Road map needed for Myanmar’s transition, say experts

14 August 2017
Road map needed for Myanmar’s transition, say experts
U Phyo Zeyar Thaw, Member of Parliament, Pyithu Hluttaw, U Aung Kyi Nyut, Member of Parliament, Amyotha Hluttaw, Daw Thin Thin Aung, Director, Mizzima Media Group and U Tin Maung Than, Myanmar Development Resource Institute (MDRI). Photo: Min Min for Mizzima

Myanmar needs a road map for its transition from a military dictatorship to a full democracy.
This was the essential theme to come out of a panel discussion on the weekend entitled, “Stock-taking: Where is Myanmar in its Transition.”
The panelists were U Phyo Zeyar Thaw, Member of Parliament, Pyithu Hluttaw, U Aung Kyi Nyut, Member of Parliament, Amyotha Hluttaw, and U Tin Maung Than, Myanmar Development Resource Institute (MDRI). The session was moderated by Daw Thin Thin Aung of the Mizzima Media Group.
The following is an assessment of the discussions by the three panelists:
The essence of taking stock of democratic transition involves identification of progress on the fronts of human rights promotion, rule of law and the systems of governance.  On this front, some of the empirical evidence points out that Myanmar has achieved progress to a certain extent (a study from MDRI scholar puts it at around 50%). There is still lot more to achieve. In general there appears to be a positive view on the transition process in terms of various democracy indicators.

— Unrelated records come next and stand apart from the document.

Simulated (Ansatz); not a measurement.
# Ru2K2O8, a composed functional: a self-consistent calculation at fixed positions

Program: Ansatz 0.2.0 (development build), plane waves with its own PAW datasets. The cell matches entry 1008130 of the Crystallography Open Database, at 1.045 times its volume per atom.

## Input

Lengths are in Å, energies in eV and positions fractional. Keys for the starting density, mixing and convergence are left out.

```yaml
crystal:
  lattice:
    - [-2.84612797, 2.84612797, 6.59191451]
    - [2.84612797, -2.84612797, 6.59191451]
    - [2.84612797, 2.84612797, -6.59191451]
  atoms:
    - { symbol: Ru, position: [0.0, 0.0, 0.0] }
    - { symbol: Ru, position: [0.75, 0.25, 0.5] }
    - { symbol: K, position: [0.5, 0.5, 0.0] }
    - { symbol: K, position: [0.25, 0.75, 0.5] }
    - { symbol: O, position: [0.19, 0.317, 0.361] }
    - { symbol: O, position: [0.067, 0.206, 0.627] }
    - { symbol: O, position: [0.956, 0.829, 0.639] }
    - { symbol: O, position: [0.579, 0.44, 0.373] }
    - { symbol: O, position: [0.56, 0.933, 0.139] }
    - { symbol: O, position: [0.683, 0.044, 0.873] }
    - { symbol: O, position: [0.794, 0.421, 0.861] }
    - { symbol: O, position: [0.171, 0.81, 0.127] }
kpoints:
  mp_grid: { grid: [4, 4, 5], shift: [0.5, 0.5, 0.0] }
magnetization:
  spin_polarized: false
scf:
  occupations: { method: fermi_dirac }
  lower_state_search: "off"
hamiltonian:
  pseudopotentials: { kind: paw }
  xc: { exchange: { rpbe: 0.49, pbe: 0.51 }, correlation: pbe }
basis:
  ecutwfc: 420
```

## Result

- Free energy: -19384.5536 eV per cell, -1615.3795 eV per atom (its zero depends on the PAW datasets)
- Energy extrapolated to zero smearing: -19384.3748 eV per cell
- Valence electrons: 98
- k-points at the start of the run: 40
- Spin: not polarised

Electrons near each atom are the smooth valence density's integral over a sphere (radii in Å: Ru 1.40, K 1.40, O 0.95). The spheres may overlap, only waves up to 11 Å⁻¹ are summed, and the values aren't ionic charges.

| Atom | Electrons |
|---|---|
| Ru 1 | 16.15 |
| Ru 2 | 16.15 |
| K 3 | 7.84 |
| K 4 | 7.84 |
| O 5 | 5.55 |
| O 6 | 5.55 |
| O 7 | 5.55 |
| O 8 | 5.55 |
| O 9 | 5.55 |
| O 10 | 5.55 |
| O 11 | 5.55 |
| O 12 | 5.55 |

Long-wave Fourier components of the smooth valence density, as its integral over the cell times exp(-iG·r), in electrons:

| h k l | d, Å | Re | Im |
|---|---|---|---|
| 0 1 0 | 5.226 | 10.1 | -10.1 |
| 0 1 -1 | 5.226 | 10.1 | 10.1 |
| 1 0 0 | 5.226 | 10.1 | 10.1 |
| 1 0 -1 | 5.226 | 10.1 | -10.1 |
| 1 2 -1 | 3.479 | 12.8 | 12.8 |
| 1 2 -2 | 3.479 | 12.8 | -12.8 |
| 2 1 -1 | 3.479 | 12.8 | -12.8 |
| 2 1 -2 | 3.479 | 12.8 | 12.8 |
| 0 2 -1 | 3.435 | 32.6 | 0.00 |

Transition to democratic process involved existence and working of independent political parties, acknowledgement and taking action on human rights violations. Fair and transparent election process is one step in that direction.
What is critical from this stage of assessment is to develop a clear road map and comprehensive strategy for transition. A time-bound action plan is important in terms of strengthening institutions, processes of reforms in economic, social and development fronts.  A vision led processes are critical.  That enables setting up indicators of progress over time.
There are institutions that are set up as part of the constitutional process and each of them have their roles to move forward.  The military, parliament and administration need to engage in discharging their respective duties with accountability. Elements of good governance involves ensuring rule of law, respect for human rights of all. Media and CSO freedom also part of good governance that needs to be established.
The idea of change in mind-set and forward looking thinking involves not living in the past (or trapped by the past) but looking into the future.  This would mean a fresh approach is needed in terms of vocabulary and terminologies that we use in the process of transition and peace process. While acknowledging the struggles and sacrifices of many in the democratization process, it is important to note that living in the past does not make us move forward.
Democratization would also mean working together with all stakeholders while identifying differences in the positions and perspectives.  There is need to ensure that all institutions take their responsibilities and ensure that they discharge the same effectively.
Parliament is discharging its duties in terms of repealing some of the laws and amending some in order to ensure that there is an environment of freedom and democratic functioning of institutions. This process is gradual and we may not expect all changes to occur in a short span of time.
It is to be understood that democratic transition has raised lot of expectations. In terms of federalism, it is a long drawn process that is linked to peace and reconciliation. Some of the changes that people are expecting are also linked to the constitutional reform that is to be addressed through a broad based engagements of all stakeholders.
In order to ensure lasting peace, there is a need to have more engagement of institutions (government and non-state actors) to meet more often and build trust and understanding. Expectations and aspirations of all stakeholders have to be accommodating without judging each other.
There are also aspects that need to learn from the culture and society of Myanmar, particularly, the perspective on rights which has to be seen as co-terminus with obligations.  Questions like what kind of responsibilities and obligations that each institution had and how they discharge and what are the obligations of the citizens are critical.
In terms of international organisations, what they can do in future depends on how the country develops a vision for its democratic transition and systematic thinking on this is required. With clear vision and objectives laid down, international assistance can be used effectively.
In terms of stock taking, there are several initiatives on the economic front in order to enable private sector participate in the development process.  Still there are lot more to do in building investor confidence. Several laws like the investment law and the companies act have also been some of the developments and more needs to be done.
Similarly several laws are being discussed and to be reformed in the coming years in addressing human rights challenges.
From the perspective of peace and stability, there is a broad consensus that there would be territorial integrity and the task in front of the people is to take forward the political dialogue and peace process with the support of all stakeholders. There is a clear role for CSOs also in this process. This is a not a time-bound process but at the same time there can be ways of accelerating the process.
Another aspect related to moving forward is strengthening the governance and management capacities of the system. 
Finally, confidence and trust are critical for successful achievement of democratic transition.  We need to recognize now NLD is in the driver’s seat and it needs to manage people’s expectations and take on board constructive criticism of the people and respect the views of people as feedback to improve its performance.